Robert Crumb portrait is showing at "Juxtapozed" Fort Wayne Museum of Art

April 22 - July 9, 2017

This exhibit, a collaboration with Los Angeles-based gallery Thinkspace, showcases the New Contemporary movement,  widely considered the largest and longest running art movement in history. The exhibit celebrates the impact of one of its most enduring media platforms, Juxtapoz Magazine, and is presented in conjunction with a major retrospective of the work of its founder and most iconic trailblazer, Robert Williams.

The New Contemporary Art Movement has been largely self-sustained by a network of alternative cultural platforms outside the mainstream and institutionally-vetted art markets, including social media, blogs, zines, underground collectives, galleries, and urban and alternative spaces. Copro and Thinkspace galleries in Los Angeles are two of the movement's most visible and active proponents, taking the work to art fairs, collaborating with galleries internationally, and opening institutional channels for its exhibition and appreciation. Boasting over 400,000 followers through its various social media outlets, Thinkspace has helped to bring the work to a wider international audience. As the movement continues to expand on a global scale, its diversity, inclusivity, and vitality set it apart from more exclusionary art world models. 

Co-founder and Curator of Thinkspace, Andrew Hosner, says, "Our plan is to continue to knock on the door of the establishment until more listen, more take notice, more start to add these artists to their permanent collections, and start to give the movement the attention it has earned and deserved."

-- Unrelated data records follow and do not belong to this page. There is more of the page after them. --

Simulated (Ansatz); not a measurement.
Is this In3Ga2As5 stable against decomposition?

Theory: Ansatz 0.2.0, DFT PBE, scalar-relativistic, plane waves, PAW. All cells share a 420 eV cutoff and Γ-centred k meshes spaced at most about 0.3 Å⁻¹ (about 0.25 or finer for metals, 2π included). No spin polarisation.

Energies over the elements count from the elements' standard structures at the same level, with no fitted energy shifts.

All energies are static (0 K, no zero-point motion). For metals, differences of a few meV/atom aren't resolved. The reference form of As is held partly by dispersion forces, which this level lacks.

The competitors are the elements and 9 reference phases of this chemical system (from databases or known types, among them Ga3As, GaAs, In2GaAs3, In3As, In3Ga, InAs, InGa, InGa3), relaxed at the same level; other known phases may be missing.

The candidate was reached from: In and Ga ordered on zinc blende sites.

'Juxtapozed', a show title drawn from the magazine of the same name in the imperative tense, celebrates the legacy made possible byJuxtapoz Magazine. The access the publication has facilitated since the early "90s to a widely cast variety of media and expressions has shaped the movement itself and preserved its continued relevance. Founded in San Francisco in 1994 by Robert Williams, Craig Stecyk, Greg Escalante, Eric Swenson and Fausto Vitello, Juxtapoz evolved from the intent to foster and support the art and culture of the underground. The magazine provided an alternative voice and narrative as a counterpart to the dominant New York-centric discourse of contemporary art and featured artists who straddled the boundaries between "high" and "low" culture. Aligning itself with the aesthetics of contemporary street culture, figurative art, California car culture, gig posters, tattoos, graphics, psychedelia, and comics, the publication became a conduit and forum for an entirely new generation of artists who were latching on to a populist visual vernacular.

'Juxtapozed' features installations by Laurence Vallieres and Icy and Sot, plus site-specific murals by Cinta Vidal & Meggs. The group exhibition features individual works by 48 New Contemporary artists, including 1010, Aaron Nagel, Alex Garant, Allison Sommers, Amy Sol, Bec Winnel, Benjamin Garcia, Chris Mars, Cinta Vidal, Craig "Skibs' Barker, Daniel Bilodeau, David Rice, Derek Gores, Dulk, Erik Siador, Erika Sanada, Fernando Chamarelli, Frank Gonzales, Fuco Ueda, Ian Francis, Jeff Gilette, Joe Sorren, Joel Daniel Phillips, Jolene Lai, Jon Swihart, Josh Keyes, Juan Travieso, Kazuhiro Tsuji, Kelly Vivanco, Kikyz1313, Lauren Brevner, Liz Brizzi, Mark Ryden, Martin Whatson, Martin Wittfooth, Mary Iverson, Mike Davis, Meggs, Ron English, Sepe, Sergio Garcia, Shag, Shepard Fairey, Stephanie Buer, Telmo Miel, Travis Louie, Wiley Wallace, and Yosuke Ueno.

 

This exhibition has been organized by Andrew and Shawn Hosner, curators and co-owners of Thinkspace Art Gallery, Josef Zimmerman, curator of New Contemporary Art at the Fort Wayne Museum of Art, with the assistance of Gary Pressman of Copro Gallery in Santa Monica, CA.